The only way to reach villages across the swift Suran river is by using ropes.
Surankote, Jammu and Kashmir:
The only way to reach villages across the swift Suran river, still in spate, is by using ropes. The current is strong, although the water has begun to recede. The Army has been helping the people - who had pulled out four days days ago -across all day. They are going back home on the other side after days.
Five days of incessant rain last week made the Suran change its course, cutting off an entire village in Surankote from both sides.
Bela, Potha and Sanai villages had overnight become an island which Suran River was threatening to gobble up. The fate of over 400 people in these villages was grim.
"We tried for three days but couldn't cross, big tree trunks were being tossed about like match sticks so strong was the torrent," said Colonel GS Bhuller, the deputy commandant of 6 sector of Romeo Force, recalling the first few days of floods. On the fourth day, as intensity of the rains reduced, Colonel Bhuller and his men took boats, set up rope lines and pulled all the villagers over the next seven hours.
What were green paddy fields earlier are now a fast flowing river. As people are helped by Army jawans to cross, they inspect the damage done by what the Jammu and Kashmir Chief Minister Omar Abdullah has called the worst floods in a century.
Mohammad Kursheed has returned to a broken-down home in Bela village. He says he had over 42000 square feet of paddy fields, every bit of which has been devoured by the river. "I have nowhere to stay, no land and I cannot rebuild the house," he says.

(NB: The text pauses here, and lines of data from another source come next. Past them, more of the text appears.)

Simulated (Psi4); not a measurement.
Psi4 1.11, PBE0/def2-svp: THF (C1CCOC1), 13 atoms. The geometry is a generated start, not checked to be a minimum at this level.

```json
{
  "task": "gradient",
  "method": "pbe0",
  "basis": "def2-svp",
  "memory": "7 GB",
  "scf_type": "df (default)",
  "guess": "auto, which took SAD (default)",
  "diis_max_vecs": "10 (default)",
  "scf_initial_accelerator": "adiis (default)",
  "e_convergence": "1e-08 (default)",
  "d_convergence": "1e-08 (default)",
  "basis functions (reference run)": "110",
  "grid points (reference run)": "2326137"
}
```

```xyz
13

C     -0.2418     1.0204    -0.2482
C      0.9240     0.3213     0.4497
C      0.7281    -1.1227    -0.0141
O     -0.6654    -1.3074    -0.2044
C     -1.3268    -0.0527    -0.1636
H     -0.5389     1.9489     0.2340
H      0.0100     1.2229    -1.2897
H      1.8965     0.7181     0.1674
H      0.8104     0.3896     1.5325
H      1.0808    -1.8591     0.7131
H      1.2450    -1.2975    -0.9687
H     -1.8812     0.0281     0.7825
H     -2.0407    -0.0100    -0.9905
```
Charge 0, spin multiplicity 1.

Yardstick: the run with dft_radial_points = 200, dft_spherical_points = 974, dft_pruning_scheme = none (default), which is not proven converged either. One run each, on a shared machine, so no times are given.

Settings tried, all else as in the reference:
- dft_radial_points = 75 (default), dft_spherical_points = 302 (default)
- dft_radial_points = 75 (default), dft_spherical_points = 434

No house in the village is habitable anymore. A woman with a toddler on her lap sits stunned next to what was home. "I have nothing to wear anymore," she says.
A little distance away, another family comes to terms with what is left of their house. Jamela Begum says, "My husband is in Srinagar and I haven't heard from him in 10 days... As long as the relief camp is on we have a roof over our head, but I don't know what will happen thereafter.
Two young boys who just made the perilous journey across the river, learn that the ground where they played cricket till last week, does not exist anymore. Home is a house now half washed away. "We are now living in a tent ...my exams are 12 days away ... I don't have any books," Shakil Ahmed says.
His neighbours frantically try to salvage what they can to carry back to the relief camp - school across the river.
Bela village will take a long time to build again. As will thousands of other villages, still cut off. The only way to reach them is through these streams that have come up almost overnight. Holding a rope and a soldier's hand.